Why wear eye protection

It seems anymore that we are told to wear eye protection for almost any and all jobs. Nothing wrong with that. I would rather be wearing eye protection even if the risk of eye injury is infinitesimaly small than not be wearing it when I need it and go through the rest of my life either blind or with only one good eye.

That being said, all eye wear is not created equal and in order to be properly protected, you need to identify the hazard or risk an eye injury even if you are wearing eye protection.
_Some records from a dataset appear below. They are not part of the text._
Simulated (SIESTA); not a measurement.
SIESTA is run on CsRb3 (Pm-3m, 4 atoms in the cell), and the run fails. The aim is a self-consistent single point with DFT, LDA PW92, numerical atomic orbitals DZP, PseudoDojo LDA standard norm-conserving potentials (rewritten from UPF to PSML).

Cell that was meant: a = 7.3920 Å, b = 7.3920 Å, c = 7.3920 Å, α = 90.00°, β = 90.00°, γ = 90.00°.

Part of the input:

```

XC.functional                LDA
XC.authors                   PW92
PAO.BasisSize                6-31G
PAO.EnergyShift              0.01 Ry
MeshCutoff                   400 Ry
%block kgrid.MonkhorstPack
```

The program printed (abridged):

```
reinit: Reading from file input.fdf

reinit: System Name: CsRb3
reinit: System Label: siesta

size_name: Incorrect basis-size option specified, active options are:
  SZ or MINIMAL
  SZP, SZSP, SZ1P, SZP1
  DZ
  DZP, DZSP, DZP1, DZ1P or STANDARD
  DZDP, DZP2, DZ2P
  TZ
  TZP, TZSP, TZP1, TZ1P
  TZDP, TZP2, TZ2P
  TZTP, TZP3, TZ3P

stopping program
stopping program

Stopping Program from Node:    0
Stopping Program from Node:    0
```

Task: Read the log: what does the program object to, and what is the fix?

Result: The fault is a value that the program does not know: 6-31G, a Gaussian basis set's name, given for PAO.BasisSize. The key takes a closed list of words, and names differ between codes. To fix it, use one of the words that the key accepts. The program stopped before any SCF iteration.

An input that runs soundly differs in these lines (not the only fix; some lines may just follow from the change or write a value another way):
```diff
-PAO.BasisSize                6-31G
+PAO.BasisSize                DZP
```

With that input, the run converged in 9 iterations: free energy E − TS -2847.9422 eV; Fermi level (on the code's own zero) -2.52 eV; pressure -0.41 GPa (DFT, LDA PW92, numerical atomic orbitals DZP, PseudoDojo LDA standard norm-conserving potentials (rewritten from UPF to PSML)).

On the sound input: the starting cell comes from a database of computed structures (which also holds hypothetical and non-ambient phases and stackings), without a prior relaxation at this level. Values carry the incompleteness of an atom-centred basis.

OSHA identifies five hazards when it comes to possible eye injury:

1. Impact – This is probably the first one that people can identify. There are a myriad of safety glasses out there in all sizes, styles, shades and shape that are designed to protect your eyes from flying objects. Additionally, depending on the work being done, faceshields or goggles might be a better choice (if, for example, you need to protect the whole face rather than just the eyes, a faceshield would be a better option).

2. Dust – Safety glasses have been found to be extremely ineffective in protecting against eye injuries where there is dust in the air. The dust particles simply flow under, around or over the lens and find their way into your eye. Goggles are the obvious choice in this instance.

3. Chemicals – If the hazard is a chemical rather than a flying piece of debris, safety glasses are not going to be adequate. A chemical splash might result in the liquid dripping down into the eyes in spite of the fact that the glasses protected against immediate splash contact. Chemical splash goggles and/or a faceshield would be the best manner of protection.

4. Heat – If the hazard is extreme temperatures, a heat shield, welding goggle or welding helmet is needed. If you are using a heat shield in instances of molten metal or chemicals that may splash, you will need to double up with a heat goggle under the heat shield.
Electrical arc flash is a good example of this type of application. Arc flash kits (like this one from National Safety apparel) come complete with a high heat faceshield because of the extreme temperatures generate by an arc flash.

5. Optical Radiation – Even the briefest of contacts with optical radiation or lasers can permanently damage the eye. In this instance, you will need special “laser eyewear“. Here again, not all laser eyewear is equal in protection. You will need to identify the filter type, the laser type, the wavelength, the lens color and the VLT% in order to get the correct protection factor.

Note: if you are wearing a faceshield that can be pivoted up, as most faceshields do, OSHA requires that you wear safety glasses or googles under the faceshiel. The idea being that the hazard might occur while the faceshield is in the “up” position.

2 thoughts on “Why wear eye protection

  1. buli

    Do I have to wear eye protection glasses even when I’m seated not working? Because I’ve argued with my boss about this. He wants me to wear them even when I’m not work just sitting but I can’t cos my eyes ich….

    • If you are in the break room or outside on a break where there is no need to wear eye protection because there are no hazards around I think that your boss should allow you to take the glasses off. Ultimately, however, the company makes the rules. Many companies have a 100% eyewear policy because they want to protect your eyes no matter what and understand that if people take their glasses off they are likely to forget to put them back on. Your company is perfectly within it’s rights to mandate that protective eye wear be worn at all time when on the premises.
      If you are having issues with discomfort, you might need to get new glasses (there are a lot of different options available out there) or get your eyes checked. Safety glasses shouldn’t be the cause of eyes itching. If your eyes are uncomfortable it may either mean that you need to see the optician or that you need to wear foam lined eye wear (something like this: http://www.nationalsafetyinc.com/58116/259214/Goggles/Pyramex-XSG-Goggles.html) because you are getting dust or something else in your eyes. Either way, removing your safety glasses isn’t going to make your eyes feel better.